Irit Chen

Israeli-German relations; Jewish life in Germany after 1945

I am a Ph.D. student at the Department for Jewish History and Contemporary Jewry at the Hebrew University of Jerusalem. My dissertation project, which is written under the supervision of Prof. Yfaat Weiss and Dr. Sharon Livne, focuses on the Purchasing Mission to Cologne, the Israeli executive body which was sent to the Federal Republic of Germany in years 1953-1965 in order to implement the Reparations Agreement, before diplomatic relations were established. The purpose of this research is to examine the activities of the Mission in light of the ambivalent policy that characterized the contacts between Israel and Germany prior to the diplomatic relations, and in light of the affiliation by Purchasing Mission members to the Jewish-German identity.

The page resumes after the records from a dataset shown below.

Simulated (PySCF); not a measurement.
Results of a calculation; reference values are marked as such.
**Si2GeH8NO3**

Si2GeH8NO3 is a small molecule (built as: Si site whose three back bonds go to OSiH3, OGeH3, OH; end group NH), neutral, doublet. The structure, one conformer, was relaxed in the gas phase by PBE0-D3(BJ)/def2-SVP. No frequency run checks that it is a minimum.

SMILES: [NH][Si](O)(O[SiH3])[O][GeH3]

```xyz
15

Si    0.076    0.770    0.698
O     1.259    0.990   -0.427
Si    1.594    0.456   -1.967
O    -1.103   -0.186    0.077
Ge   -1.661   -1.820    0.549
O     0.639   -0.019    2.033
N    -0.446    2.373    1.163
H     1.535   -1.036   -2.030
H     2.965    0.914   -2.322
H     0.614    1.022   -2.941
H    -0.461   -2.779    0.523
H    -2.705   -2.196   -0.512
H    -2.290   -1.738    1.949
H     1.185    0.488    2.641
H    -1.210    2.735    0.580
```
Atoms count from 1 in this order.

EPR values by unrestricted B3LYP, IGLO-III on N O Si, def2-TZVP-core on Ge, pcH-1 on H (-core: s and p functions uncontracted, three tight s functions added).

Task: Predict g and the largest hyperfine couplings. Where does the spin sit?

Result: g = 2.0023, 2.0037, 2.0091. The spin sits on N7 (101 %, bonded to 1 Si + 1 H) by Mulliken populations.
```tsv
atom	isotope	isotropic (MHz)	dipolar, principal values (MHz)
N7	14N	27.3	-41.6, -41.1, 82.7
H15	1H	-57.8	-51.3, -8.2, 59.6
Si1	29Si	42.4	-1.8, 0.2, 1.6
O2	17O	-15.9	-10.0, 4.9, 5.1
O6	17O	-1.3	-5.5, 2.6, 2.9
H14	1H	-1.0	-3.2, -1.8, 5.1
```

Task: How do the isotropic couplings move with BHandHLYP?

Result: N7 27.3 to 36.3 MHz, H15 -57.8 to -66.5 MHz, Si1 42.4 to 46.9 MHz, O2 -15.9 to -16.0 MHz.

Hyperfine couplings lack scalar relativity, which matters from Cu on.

I completed my Master degree (Summa cum laude) in Modern German and European Studies at the University of Haifa. My Master Thesis, which received the Graduate Studies Dean’s Prize for Outstanding Master Thesis, examined the work of the Israeli consulate in Munich in years 1948-1953 in light of the Israeli duality towards Germany: boycott measures on the one hand and utilitarian contacts on the other hand. I received my Bachelor in Psychology and Political Science (Summa cum laude) from the University of Haifa.
I take part in the project Traces of German-Jewish History: Preserving and Researching German-Jewish Archives in Israel, a joint collaboration between The Franz Rosenzweig Minerva Research Center at the Hebrew University of Jerusalem and the Deutsche Literatur Archiv (Marbach).
As part of the Da’at Hamakom project, I will examine the status of German assets in Israel and their influence on the relations between the two countries by analyzing the course of the Israel-German discussions in the late 1960’s about the question of ownership of The Augusta Victoria Compound on the Mount of Olives in Jerusalem. The compound was built in the early 20th Century by the German Emperor Wilhelm II, was confiscated by the British at the outbreak of World War II and at the end of the battles of the 1948 Arab–Israeli War a Jordanian military outpost was established there. At the end of the Six-Day War in 1967, the compound was part of Israel and stood at the center of discussion between Israel and Germany about it’s de jure and de facto ownership, only a few years after the establishment of diplomatic relations between the countries.